Cable cars

“A cable car system, linked to the modern and spotless metro, moves tens of thousands of hillside residents each day, dramatically cutting commuting times to the city centre” (Brodzinsky, 2014). This innovation in Medellin, Columbia not only improved the commuting time, but it has given an opportunity for a safer environment. As it being known for heavy gangs and drug trafficking, many of the locals would often get questioned by gang members or even killed by a stray bullet walking up and down to their destinations. Children would have to walk hundreds of steps to get to and from somewhere such as school or the library. Although there is still gang and drug activity, these kind of innovations give residents something to feel good about. This area, known as slum, is now getting more attention by tourists, which brings in more revenue for Medellin. Maybe it’s not just about the money flowing in, but the fact that more outsiders are lighting up the area with a positive influence. It is giving locals living in a dangerous environment  a sense of being relatable to other parts of world, instead of feeling like they will never be more than what their slum neighborhood provides.  As another classmate mentioned in their blog, escalators are now in Medellin, Columbia as well. Which goes hand in hand with the cable cars.

How does the project address all 5 factors?:

Environment: It has decreased the violence; Economics: It brings in tourists, which brings in money but also more diversity within the depressed area; Social Equity: It has given the residents an opportunity to cut commuting time and have them reach farther destinations; Energy & Health: Instead of having to climb hundreds of steps to get around, this gives the residents and easier way and safer way to stay away from gang activity.

Cable car

Picture from:


Brodzinsky, Sibylla. “From Murder Capital to Model City: Is Medellín’s Miracle Show or Substance?” The Guardian. Guardian News and Media, 17 Apr. 2014. Web. 01 Apr. 2017.

Peterson, Garry. “Cable Cars as Urban Public Transport in Medellin.” Seeds of Good Anthropocenes. N.p., 17 Feb. 2017. Web. 01 Apr. 2017.


4 thoughts on “Cable cars

  1. It seems like it would be really fun to commute on these! I think it would also help lower the density of traffic at street level which could speed up travel times there too. Great idea!

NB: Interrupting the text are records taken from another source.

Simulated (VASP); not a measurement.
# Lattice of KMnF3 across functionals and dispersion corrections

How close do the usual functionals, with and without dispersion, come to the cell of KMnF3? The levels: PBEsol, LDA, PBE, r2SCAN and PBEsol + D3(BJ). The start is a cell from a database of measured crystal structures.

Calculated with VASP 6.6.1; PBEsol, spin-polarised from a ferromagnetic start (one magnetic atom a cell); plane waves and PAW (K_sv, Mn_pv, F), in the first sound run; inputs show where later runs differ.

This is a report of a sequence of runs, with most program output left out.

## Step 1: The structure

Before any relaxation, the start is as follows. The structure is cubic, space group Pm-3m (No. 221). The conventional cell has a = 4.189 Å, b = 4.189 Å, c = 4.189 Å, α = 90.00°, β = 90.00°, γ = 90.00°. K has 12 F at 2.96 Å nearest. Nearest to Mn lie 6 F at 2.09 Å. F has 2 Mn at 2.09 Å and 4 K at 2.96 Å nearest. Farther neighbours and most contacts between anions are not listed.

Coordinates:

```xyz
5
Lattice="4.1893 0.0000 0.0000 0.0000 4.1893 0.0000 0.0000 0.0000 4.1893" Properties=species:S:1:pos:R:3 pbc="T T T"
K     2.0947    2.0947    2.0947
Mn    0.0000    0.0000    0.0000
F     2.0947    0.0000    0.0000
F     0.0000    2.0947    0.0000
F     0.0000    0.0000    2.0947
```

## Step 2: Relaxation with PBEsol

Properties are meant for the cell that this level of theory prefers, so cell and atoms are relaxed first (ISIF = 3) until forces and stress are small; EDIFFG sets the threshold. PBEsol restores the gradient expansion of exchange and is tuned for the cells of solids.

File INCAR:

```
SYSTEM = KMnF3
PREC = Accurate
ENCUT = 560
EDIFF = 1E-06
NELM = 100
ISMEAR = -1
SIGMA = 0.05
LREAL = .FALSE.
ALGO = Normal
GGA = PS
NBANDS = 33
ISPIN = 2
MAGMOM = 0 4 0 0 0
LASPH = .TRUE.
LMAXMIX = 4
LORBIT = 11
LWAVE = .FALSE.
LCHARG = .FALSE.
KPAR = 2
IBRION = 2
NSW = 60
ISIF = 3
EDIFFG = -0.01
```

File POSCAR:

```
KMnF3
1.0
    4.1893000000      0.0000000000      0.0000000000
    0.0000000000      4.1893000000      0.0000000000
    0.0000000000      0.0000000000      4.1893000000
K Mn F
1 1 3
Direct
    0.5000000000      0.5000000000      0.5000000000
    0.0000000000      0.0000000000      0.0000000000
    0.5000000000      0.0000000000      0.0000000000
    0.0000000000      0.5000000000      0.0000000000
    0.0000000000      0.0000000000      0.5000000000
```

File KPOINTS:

  2. I can see this happening in more cities. This would limit the oil usage and gas, this would allow less pollution as well. But imagine the cable cars in Chicago. I would like to see this happen.


  3. I agree with the other comments. This seems like a such a cool way to commute! Like you said, I think this would be used more for tourists rather than residents. Its a good way to lower pollution and limit oil and gas usage without even realizing it. It would be interesting to see if this can completing replace current transportation systems.


  4. This looks like it’ll work well for Medellin, but I don’t think it’ll fair very well in many other places. The geography has to be just right in order for this to work. This would have no chance in any typical american city because of the the skyscrapers and desnity. On the positive note, all the things you mentioned are great. Using cheaper public transportation instead of cars is always a great option.